Issue #1290: Stopped using metadata for optimized count path

GoogleCloudDataproc / spark-bigquery-connector

BigQuery data source for Apache Spark: Read data from BigQuery into DataFrames, write DataFrames into BigQuery tables.

Apache License 2.0

378 stars 198 forks source link

Issue #1290: Stopped using metadata for optimized count path #1293

Closed vishalkarve15 closed 1 month ago

vishalkarve15 commented 2 months ago

TableInfo.getNumRows() only covers the data that's materialized to data files, without including the data in streaming buffer. The data in streaming buffer (a.k.a, ingested through Write API, but not converted to data file yet) is readable using ReadAPI, but accessing TableInfo.getNumRows() won't reflect whatever changes are made in the streaming buffer. Running a select count(1) query works, as it triggers actual data scan through ReadAPI.

This issue only affects direct write.

vishalkarve15 commented 2 months ago

/gcbrun

vishalkarve15 commented 2 months ago

/gcbrun

vishalkarve15 commented 2 months ago

/gcbrun

vishalkarve15 commented 2 months ago

We have 2 options here:

fallback to TableInfo for requirePartitionFilter tables. But this preserves existing behavior with potential for incorrect count.
use count(*) for requirePartitionFilter tables which fails if partition filter is not specified. This is a breaking change.
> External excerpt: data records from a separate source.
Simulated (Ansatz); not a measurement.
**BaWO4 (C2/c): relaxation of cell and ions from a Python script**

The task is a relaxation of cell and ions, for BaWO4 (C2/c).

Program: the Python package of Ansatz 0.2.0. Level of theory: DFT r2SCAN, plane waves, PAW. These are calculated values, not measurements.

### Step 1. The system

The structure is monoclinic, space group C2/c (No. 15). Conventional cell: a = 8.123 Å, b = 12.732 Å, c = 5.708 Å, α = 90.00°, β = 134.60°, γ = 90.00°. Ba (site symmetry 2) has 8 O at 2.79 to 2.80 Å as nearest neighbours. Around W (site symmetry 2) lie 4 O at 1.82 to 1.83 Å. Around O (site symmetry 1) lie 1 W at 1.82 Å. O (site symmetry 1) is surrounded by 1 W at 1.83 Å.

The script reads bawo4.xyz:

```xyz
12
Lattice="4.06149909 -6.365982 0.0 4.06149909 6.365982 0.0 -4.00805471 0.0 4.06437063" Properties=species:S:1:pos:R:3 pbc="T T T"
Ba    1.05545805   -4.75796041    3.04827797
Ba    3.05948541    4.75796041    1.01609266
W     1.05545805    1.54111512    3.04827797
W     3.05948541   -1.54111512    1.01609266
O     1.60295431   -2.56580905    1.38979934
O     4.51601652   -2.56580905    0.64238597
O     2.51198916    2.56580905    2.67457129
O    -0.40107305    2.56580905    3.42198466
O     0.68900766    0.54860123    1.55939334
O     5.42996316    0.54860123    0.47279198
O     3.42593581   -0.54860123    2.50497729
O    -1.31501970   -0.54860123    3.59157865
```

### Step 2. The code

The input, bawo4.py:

I'd prefer the 2nd option which makes it a breaking change, because it is the intended behavior of require partition filter.

davidrabinowitz commented 2 months ago

Or option 3: if requirePartitionFilter is true, run SELECT COUNT(*) FROM <table> WHERE <partition_column> BETWEEN <min-val> AND <max-val> where the min/max values are based on the type - MIN_LONG/MAX_LONG for range partitions, 0001-01-01 / 9999-12-31 for date partitions. Perhaps <partition_column> != null will work as well.